On July 18, 2014, we lost the 102-year-old woman who had been our best buddy for the last four years. Pearle Shepard was a friend of my dad's from the 20's through the 40's, and they corresponded for years. She saved the hundreds of pages of letters that he wrote her and returned the letters after the end of WWII. These letters my father wrote had intimate details about his life growing up on a farm in southern Michigan in the 19-teens, a wonderful story about a month-long move from Michigan to Florida, and hundreds of paragraphs that enabled me to learn about my father's personality, morality, political and religious beliefs, and his favorite books and authors. Had she not been so generous as to return these letters, and had my parents not been so smart as to not save those letters for me to read, I would have never been able to learn my dad's history. Through the miracle of the Internet, I was able to meet her for the first time in April of 2010, when she was 98. Here is the remembrance I gave at her funeral on August 23, 2014.

Pearle Gay Shepard was a part of our family since the 1920’s. She and my father went to school together, traveled in the same circles in St. Petersburg, and corresponded with each other from two sides of the earth while my dad was in the army during WWII. She saved every letter my father had written her. These pages he wrote her from New Guinea became the autobiography that my dad didn’t live long enough to tell me about in person.

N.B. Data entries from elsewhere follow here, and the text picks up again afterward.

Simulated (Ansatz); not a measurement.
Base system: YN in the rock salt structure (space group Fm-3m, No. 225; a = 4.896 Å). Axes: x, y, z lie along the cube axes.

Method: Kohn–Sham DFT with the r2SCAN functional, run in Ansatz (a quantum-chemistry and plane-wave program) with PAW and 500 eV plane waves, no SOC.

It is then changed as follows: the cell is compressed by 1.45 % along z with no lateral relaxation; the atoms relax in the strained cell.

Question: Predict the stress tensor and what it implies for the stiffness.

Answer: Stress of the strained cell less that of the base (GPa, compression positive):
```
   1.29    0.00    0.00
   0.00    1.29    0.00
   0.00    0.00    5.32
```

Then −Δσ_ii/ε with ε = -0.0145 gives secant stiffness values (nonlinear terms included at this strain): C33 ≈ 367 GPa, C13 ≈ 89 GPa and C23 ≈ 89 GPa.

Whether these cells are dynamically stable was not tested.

When I first heard about her when I was a kid, I asked my mother, “What happened to that Pearle lady?” She didn’t know. Nobody knew. No one even had a picture of her. She wasn’t in the phone book, and back then that was what our search options were limited to. Mom said, “I’m sure she got married and had a good life.” Well, she was half right.

The letters my father wrote her always started with, “Dear Pearle,” and the collection amounted to about 400 pages. Not all the letters were dated, so it was a big chore, five or six years ago, for me to try to put them in chronological order and then re-read them, start to finish, so I could make sense of the relationship the two of them had. In this pile of paper, there is one single undated page that just reads, “Dear Pearle, I love you, I love you, I love you.” That’s all it says. There is no explanation in any of the other letters as to why he wrote that.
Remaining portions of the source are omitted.